Kalam Cosmological Argument
The Kalam cosmological argument is often used by theists, especially Christians and Muslims, to philosophically justify their belief in God. It goes as follows:
- Everything that begins to exist has a cause.
- The universe began to exist. (“Universe” is defined as all matter, energy, and time.)
- Therefore, the universe has a cause.
They follow with the claim that the cause for the universe has to be an uncaused cause, or God.
The trouble with this is: “God” is nowhere mentioned in the premises, and so is not a valid conclusion within this logical structure.
The first premise has problems before it can be accepted.
We as humans have not observed “everything.” In fact, the amount of observations we have made pale in comparison to “everything” there is. There may be “Black Swans” we haven’t come across. Also:
The law of conservation of energy - energy can neither be created nor destroyed—only converted from one form of energy to another.
We have not observed anything “begin to exist” in the sense that it came from nothing. Everything we have observed so far is a rearrangement of atoms or energy. So this premise is either ill-defined or invalid.
Even if it was hypothetically true, we could not demonstrate it well enough to make it epistemologically acceptable.
As for the second point...
Before the Planck Epoch of the Big Bang, physics as we know it break down. We simply don’t know what happened beyond this point in time. Everything we can come up with is pure speculation.
Was there a singularity of compact matter and energy? If so where did this come from? Are there multiple universes? Was the universe created out of nothing by an uncaused, timeless, free-thinking agent? If so, where did that come from? (Thoughts need brains, and there must be a cause for brains to exist.)
We don’t know. And when we don’t know something, the most honest position is to admit “I don’t know.” It’s not epistemologically sound to jump to a conclusion without evidence.
The third point is a composition fallacy.
fallacy of composition - inferring that something is true of the whole from the fact that it is true of some part of the whole.
The Kalam argument is as flawed as inferring that because every man has a mother, mankind as a whole must also have a mother. Or that because a chocolate chip is made from chocolate, the entire chocolate chip cookie must also be made from chocolate.
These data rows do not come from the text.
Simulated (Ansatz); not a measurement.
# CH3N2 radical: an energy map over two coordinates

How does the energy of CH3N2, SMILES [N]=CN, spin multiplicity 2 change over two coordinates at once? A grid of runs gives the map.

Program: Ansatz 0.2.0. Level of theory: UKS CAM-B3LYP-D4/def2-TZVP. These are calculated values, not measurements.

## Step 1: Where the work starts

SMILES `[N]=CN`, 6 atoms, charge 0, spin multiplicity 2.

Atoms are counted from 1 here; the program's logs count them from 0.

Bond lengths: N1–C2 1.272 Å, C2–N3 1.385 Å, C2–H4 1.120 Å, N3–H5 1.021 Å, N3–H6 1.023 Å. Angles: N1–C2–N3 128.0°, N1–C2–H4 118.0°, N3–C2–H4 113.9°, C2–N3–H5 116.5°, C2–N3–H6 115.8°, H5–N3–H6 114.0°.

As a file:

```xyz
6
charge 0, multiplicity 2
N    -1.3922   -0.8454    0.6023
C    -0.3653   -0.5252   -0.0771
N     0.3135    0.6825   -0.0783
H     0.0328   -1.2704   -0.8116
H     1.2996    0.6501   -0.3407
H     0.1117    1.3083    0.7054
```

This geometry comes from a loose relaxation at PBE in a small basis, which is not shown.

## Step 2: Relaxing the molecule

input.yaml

Just because things within the universe appear to have causes, it doesn’t automatically follow that the universe itself had a cause.
By Occam’s razor, “the universe has always existed (in some form)” is simpler than “a God has always existed and created the universe.”
While the Kalam Cosmological Argument may sound like a convincing argument on the surface, the 3 points fail on philosophical and empirical grounds.